I am glad you have continued the fight. It is a great testimony to continue working on your goal.
That F major took me about that long to learn, as well. Back then I practice maybe once or twice a week. Now I’m blessed to be able to put in about two hours every day. Recently I finished the A minor Prelude & Fugue (543); when I finally played it a choir member came up to the bench raving about how wonderful it was. “And it only took nine months to learn!” I responded 😉
Time is the most important thing. I also find the more I can love (or talk myself into loving) a piece, the easier it is. Congratulations on your fortitude, and stick with it!
Thanks for the comment Dave! I hope to be able to make the time to practice 2 hours a day eventually.
Glad to hear you’re not giving up even after a very tough lesson. While I do play for a church twice a month now, I wasn’t ready when I started. However, they were desperate and it forces me to put in the practice in order to not be too humiliated LOL. I wish I had waited a bit longer and gotten a bit better before taking the job. I am slowly getting more comfortable with it. BTW, I try to put in 6 hours per week. Your persistence inspires me!
I am going to work towards increasing my practice time. sounds like I will get there faster if I can practice more.
You are certainly are persistent. They say practice makes perfect. Many like to be perfect without practice.

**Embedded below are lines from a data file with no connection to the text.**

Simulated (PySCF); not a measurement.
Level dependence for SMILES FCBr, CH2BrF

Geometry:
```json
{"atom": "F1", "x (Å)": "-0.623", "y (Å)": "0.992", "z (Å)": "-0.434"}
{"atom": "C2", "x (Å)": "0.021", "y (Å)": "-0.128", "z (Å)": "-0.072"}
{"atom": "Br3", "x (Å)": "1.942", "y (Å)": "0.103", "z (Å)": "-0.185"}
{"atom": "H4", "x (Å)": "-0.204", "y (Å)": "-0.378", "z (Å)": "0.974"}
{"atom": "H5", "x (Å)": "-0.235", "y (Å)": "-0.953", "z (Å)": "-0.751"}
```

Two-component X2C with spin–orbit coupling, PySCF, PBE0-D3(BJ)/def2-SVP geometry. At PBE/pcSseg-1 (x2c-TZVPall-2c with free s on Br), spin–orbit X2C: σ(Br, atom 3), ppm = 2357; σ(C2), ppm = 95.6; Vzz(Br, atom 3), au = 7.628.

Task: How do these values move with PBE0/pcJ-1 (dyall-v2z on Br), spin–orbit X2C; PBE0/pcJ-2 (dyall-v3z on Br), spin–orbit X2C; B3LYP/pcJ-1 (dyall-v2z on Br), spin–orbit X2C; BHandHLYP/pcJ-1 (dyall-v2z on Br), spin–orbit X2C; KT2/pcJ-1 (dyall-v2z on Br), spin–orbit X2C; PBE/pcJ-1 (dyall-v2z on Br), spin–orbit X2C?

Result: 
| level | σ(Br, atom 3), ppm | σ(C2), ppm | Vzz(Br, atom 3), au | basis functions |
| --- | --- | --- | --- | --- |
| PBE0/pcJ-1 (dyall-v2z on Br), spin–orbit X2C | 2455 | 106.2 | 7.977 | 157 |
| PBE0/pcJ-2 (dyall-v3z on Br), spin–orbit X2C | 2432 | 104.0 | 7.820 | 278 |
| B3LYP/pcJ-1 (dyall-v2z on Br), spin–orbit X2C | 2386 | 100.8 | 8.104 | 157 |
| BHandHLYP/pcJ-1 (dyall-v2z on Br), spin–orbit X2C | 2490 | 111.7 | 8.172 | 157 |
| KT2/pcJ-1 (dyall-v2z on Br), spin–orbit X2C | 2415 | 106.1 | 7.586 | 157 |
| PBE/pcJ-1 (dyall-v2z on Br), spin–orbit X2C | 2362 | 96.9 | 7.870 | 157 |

In years gone by, 30 minutes of piano practice was all I could do in a day or get my kids to do . My mom got tired telling us girls that it was time to practice so know what she did……cancelled all lessons without telling us. I found out when I sat down to practice one day without being told to practice. Guess I didn’t like the recital thing where every piece was by memory . I took piano lesson for 4 years then became more active in band. I do sometimes play piano when home alone yet. If you remember Heidi all 4 of you kids took piano lesson at sometime in early elementary years. Music is an important part of life. IF you enjoy the organ and then keep practicing or play for your own pleasure. Eventually you can reach your goal of playing for a church.
Thanks for the comment Mom! I don’t know if knew that story about grandma cancelling your lessons!
You MUST practice 2 or 3 times per week. Practice in a church near where you work at lunchtime. Take off an extra hour at lunch now and then. You also need intermediate goals, like playing for a friend or coworker at lunch. I did this for a year to prepare for the AGO’s Associateship performance exam, which I passed on the first try. Once a week will not cut it. HTH.
I am practicing 30 to 45 minutes a session at home 4-5 days a week.